The picture of the world presented in Buddhist cosmological descriptions cannot be taken as a literal description of the shape of the universe. It is inconsistent, and cannot be made consistent, with astronomical data that were already known in ancient India. However, it is not intended to be a description of how ordinary humans perceive their world; rather, it is the universe as seen through the divyacakṣus (Pāli: dibbacakkhu), the "divine eye" by which a Buddha or an arhat who has cultivated this faculty can perceive all of the other worlds and the beings arising (being born) and passing away (dying) within them, and can tell from what state they have been reborn and into what state they will be reborn. The cosmology has also been interpreted in a symbolical or allegorical sense (see Ten spiritual realms).
Am I wrong to assume that Theravada takes the cosmology to be merely symbolical or allegorical?

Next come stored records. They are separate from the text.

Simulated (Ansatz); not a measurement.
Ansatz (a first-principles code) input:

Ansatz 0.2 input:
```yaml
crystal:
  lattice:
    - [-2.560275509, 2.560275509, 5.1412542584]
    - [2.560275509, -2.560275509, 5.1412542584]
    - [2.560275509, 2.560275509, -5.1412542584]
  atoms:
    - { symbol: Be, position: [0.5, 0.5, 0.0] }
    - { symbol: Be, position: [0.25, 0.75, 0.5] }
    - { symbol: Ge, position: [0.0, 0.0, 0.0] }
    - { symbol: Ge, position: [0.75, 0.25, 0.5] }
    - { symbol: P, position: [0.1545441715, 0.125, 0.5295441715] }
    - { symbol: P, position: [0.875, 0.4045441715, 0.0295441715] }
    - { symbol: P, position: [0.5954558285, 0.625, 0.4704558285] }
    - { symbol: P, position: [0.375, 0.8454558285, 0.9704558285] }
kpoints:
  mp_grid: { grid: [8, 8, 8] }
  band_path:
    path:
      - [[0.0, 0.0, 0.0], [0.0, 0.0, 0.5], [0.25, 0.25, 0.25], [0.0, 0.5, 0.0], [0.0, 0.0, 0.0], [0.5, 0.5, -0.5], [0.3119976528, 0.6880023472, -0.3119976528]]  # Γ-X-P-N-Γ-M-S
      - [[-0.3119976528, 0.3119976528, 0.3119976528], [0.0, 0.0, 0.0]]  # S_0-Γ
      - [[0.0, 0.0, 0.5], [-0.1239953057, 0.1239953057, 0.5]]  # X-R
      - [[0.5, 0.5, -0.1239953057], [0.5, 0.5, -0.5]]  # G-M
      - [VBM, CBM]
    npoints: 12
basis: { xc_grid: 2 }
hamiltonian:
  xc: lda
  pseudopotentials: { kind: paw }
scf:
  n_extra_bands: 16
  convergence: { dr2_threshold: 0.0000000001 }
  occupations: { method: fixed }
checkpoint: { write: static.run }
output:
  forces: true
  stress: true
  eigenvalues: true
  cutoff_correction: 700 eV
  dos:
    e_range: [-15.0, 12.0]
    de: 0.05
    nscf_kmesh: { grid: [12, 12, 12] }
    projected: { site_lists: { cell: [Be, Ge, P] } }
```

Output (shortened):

Anyway, Wikipedia says that, but then there are actual stories I've heard of monks' meditation being disturbed by gandhabbas (I believe the commentary says this?) and of people actually seeing devas... And the various miraculous stories of the suttas, Classical Theravadins take this literally, yes?
I'm not so sure what to make of cosmology based strictly on the suttas, because the suttas have so many stories of such things which are apparently literal, yet despite this, certain other stories seem to poke fun at these things.
In the Juñha Sutta, Sariputta, whose wisdom is said to be second only to the Buddha himself, is meditating and a yakkha hits him on the head. Moggallana sees this and asks Sariputta how he is feeling, and Sariputta mentions only a slight headache. Was this a joke by Sariputta or was he actually totally unaware of the Yakkha's presence?
Another sutta I remember (though I'm lacking a reference at the moment -- but it's well-known, so should be easy to find.. Mahaparinibbana Sutta, maybe?), the Buddha remarks to one of his followers that they need to step out of the way, because there are many gods who trying to see him and they're blocking his view.
Some have also remarked that the Agganna Sutta, the most elaborate sutta on the creation of the world, was a satirical parody of metaphysical speculation but the joke was lost on later commentators. Could this be true?
But in any case, if the cosmology is not literal... and it is not merely metaphorical... and it is the way a Buddha sees with his divine perception, how would this relate to mundane experience? As an example, how might a kalpa relate to the physical expansion and contraction of a universe, during the Big Bang and the theoretical Big Crunch? As another specific question, if devas can choose to take physical form or not, then what is their locality and nature when they are not in physical form?